High Court Jharkhand High Court

M.P.Singh & Ors. vs State Of Jharkhand on 23 June, 2010

Jharkhand High Court
M.P.Singh & Ors. vs State Of Jharkhand on 23 June, 2010
      IN THE HIGH COURT OF JHARKHAND AT RANCHI
                           Cr.M.P. No. 1468 of 2005
                                ------
      M.P. Singh & Ors. ...      ...     ...       ....   ......   Petitioners
                           Versus
      State of Jharkhand ..       ...   ........                   Opp. Party
                                 ------
      CORAM:         HON'BLE MR. JUSTICE D.G.R. PATNAIK
                              ------
      For the Petitioners:    Mr. Chandrajit Mukherjee, Advocate
      For the State:          Mr. D.K. Prasad, A.P.P
                              -----

07/23.06.2010

Invoking the inherent jurisdiction of this Court under Section
482
of the Code of Criminal Procedure, the petitioners have filed
the present application for quashing the order dated 15.07.2005
whereby, the learned court below had rejected the petitioners’
prayer for their exemption from personal appearance in the case,
vide C-III Case No. 342 of 1982 under Section 205 of the Code of
Criminal Procedure.

2. Heard counsel for the petitioner and counsel for the State.

3. The case against the petitioners was registered on the basis
of complaint filed by the Provident Fund Inspector alleging that in
spite of several notices, the petitioners had failed to deposit the
Linked Insurance Contributions of their employees for the month of
November, 1980 to January, 1981. On the basis of the complaint,
cognizance for the offence under Section 14 of the Employees
Provident Fund Act and Miscellaneous Provisions Act, 1952, was
taken against the petitioners by the court below.

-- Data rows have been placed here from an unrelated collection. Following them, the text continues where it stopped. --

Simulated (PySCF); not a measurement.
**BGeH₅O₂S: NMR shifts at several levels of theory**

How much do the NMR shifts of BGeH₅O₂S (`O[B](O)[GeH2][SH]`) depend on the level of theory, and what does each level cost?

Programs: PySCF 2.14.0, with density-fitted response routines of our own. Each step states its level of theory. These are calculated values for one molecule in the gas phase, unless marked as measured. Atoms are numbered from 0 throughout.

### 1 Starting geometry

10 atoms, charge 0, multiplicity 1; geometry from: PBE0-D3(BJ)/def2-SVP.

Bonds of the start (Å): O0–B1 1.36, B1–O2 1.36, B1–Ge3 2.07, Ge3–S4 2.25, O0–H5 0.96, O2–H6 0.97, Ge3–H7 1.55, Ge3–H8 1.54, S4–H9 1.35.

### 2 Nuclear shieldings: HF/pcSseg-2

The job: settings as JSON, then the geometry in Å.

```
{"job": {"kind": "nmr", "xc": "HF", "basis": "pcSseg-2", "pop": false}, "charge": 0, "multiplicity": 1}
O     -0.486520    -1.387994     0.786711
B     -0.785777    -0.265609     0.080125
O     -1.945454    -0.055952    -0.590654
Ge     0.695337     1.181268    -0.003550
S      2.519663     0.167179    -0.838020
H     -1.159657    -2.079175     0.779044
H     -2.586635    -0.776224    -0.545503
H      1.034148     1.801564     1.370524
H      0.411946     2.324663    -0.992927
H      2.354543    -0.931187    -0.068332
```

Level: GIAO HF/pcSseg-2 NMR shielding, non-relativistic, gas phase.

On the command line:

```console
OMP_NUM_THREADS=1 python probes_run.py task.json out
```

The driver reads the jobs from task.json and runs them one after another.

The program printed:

4. Assailing the impugned order, learned counsel for the
petitioners raises the following grounds:-

(i) No summon was ever served upon the petitioners
informing them of the institution of the case and of the
cognizance being taken for the offences against them.

(ii) The petitioners happen to be the Directors of M/s Aron
Chemicals (P) Ltd. living at Kolkata and they have no
knowledge whatsoever about the present case.

(iii) The offence is of technical nature and the petitioners
being old persons, living at Kolkata, will face acute
hardship and physical inconvenience, if they are
compelled to appear before the trial court on each and
every date.

(iv) The petitioners are respectable persons and they
have genuine grounds for availing the privilege of benefits
under Section 205 of the Code of Criminal Procedure. The
impugned order of the learned court below is bad in law and
has been passed only on the ground that the discretion
under Section 205 of the Code of Criminal Procedure cannot
be invoked after issuance of warrant of arrest.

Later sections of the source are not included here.